Converting Noisy or Long sentences into Readable Sentences

高橋 いつみ


In this thesis, we propose a method of converting noisy sentences and long documents into comprehensible sentences. There are three main tasks we tackled in this thesis.

The first task is the joint estimation of word-level normalization and morphological analysis. In this study, we proposed a novel method of analyzing non-standard tokens. We achieved higher accuracy and recall for word segmentation, POS tagging, and normalization than those of conventional systems. Besides, we proposed a novel method for automatically extracting pairs of a variant word and its standard form from the unannotated text. We incorporated the acquired variant-normalization pairs into Japanese morphological analysis, and it improved the recall of normalization.

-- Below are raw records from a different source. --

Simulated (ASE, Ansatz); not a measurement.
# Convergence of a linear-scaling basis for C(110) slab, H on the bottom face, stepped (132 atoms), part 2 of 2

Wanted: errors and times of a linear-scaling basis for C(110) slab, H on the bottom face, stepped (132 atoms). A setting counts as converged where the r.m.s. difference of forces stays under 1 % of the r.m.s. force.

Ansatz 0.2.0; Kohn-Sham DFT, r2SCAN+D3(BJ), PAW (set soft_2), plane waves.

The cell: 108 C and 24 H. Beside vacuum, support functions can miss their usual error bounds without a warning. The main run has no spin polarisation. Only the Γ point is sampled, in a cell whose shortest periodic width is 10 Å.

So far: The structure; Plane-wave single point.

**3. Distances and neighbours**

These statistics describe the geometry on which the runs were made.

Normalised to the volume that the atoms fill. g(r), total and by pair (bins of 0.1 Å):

The second task is the sentence-level normalization. We proposed simple but effective methods of data augmentation for encoder-decoder-based neural normalization models and achieved higher BLEU scores than that of baselines.

The third task is the document summarization. We propose a new prototype-guided length-controllable abstractive summarization model to generate comprehensive texts from a long document. Our model first extracts a prototype text and creates a summary by jointly encoding and copying words from both the prototype text and source text. Experiments with the CNN/Daily Mail dataset and the NEWSROOM dataset show that our model outperformed previous models in standard and length-controlled settings.